*811Appeal from an order of the Supreme Court, Erie County (Frederick J. Marshall, J.), entered February 12, 2003. The order granted defendant’s motion for summary judgment dismissing the complaint in a personal injury action.
It is hereby ordered that the order so appealed from be and the same hereby is unanimously affirmed without costs.

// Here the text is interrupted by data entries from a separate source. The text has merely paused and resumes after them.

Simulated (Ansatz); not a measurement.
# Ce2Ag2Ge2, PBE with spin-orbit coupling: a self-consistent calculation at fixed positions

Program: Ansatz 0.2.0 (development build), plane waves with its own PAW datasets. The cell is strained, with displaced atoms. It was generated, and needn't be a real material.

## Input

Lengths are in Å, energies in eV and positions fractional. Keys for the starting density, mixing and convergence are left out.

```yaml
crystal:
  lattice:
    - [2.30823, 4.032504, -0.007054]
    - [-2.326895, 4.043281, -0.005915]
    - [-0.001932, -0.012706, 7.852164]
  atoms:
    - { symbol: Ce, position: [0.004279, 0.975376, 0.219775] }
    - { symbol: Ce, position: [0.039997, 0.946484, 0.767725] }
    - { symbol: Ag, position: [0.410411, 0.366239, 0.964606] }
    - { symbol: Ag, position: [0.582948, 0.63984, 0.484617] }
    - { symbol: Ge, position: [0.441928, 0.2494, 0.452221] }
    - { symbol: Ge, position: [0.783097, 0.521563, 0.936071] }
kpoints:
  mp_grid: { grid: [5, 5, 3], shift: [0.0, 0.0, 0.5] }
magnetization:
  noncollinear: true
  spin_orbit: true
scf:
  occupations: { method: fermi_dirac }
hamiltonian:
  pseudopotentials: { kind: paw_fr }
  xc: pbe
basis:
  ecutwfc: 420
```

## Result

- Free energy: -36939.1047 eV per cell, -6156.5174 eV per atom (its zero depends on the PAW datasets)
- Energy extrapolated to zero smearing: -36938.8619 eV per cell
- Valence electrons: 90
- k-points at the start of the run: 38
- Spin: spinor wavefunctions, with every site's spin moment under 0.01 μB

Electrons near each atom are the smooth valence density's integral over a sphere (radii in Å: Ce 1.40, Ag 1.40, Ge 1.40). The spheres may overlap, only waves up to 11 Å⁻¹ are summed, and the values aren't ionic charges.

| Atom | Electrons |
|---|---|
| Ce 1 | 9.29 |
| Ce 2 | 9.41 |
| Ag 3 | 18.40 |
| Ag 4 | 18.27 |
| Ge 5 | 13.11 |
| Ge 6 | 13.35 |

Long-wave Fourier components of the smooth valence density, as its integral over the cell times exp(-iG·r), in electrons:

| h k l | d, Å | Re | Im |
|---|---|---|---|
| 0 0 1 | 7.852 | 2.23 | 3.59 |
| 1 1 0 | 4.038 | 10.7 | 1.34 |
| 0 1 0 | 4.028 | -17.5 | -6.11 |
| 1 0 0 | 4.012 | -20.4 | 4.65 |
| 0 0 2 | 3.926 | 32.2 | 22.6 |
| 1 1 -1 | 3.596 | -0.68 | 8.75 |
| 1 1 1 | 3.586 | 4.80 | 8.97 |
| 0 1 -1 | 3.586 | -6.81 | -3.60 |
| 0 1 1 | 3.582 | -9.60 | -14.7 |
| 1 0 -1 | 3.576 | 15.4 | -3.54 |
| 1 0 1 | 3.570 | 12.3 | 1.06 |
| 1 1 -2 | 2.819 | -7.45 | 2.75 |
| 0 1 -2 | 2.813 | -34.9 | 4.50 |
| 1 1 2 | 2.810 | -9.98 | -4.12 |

Memorandum: Plaintiff commenced this negligence action to recover for injuries she sustained when she slipped and fell on a snow and ice covered walkway at defendant’s resort hotel. Supreme Court properly granted defendant’s motion for summary judgment dismissing the complaint. Defendant met its initial burden by establishing that plaintiffs fall occurred during a storm in progress (see e.g. Grau v Taxter Park Assoc., 283 AD2d 551 [2001], lv denied 96 NY2d 721 [2001]; Camacho v Garcia, 273 AD2d 835 [2000]; Siegel v Molino, 236 AD2d 879 [1997]), and plaintiff failed to raise an issue of fact whether the walkway was defective apart from the accumulation of snow and ice. The affidavit of plaintiffs expert “did not sufficiently identify any specific industry standard upon which he relied . . ., nor did [it] supply any specific statutory or . . . code violations” (Veccia v Clearmeadow Pistol Club, 300 AD2d 472, 472 [2002]). The affidavit was thus speculative and not sufficiently probative to defeat defendant’s motion for summary judgment (see id.; Cicero v Selden Assoc., 295 AD2d 391, 392 [2002]; see generally Romano v Stanley, 90 NY2d 444, 451-452 [1997]). Present—Wisner, J.P, Hurlbutt, Scudder, Kehoe and Hayes, JJ.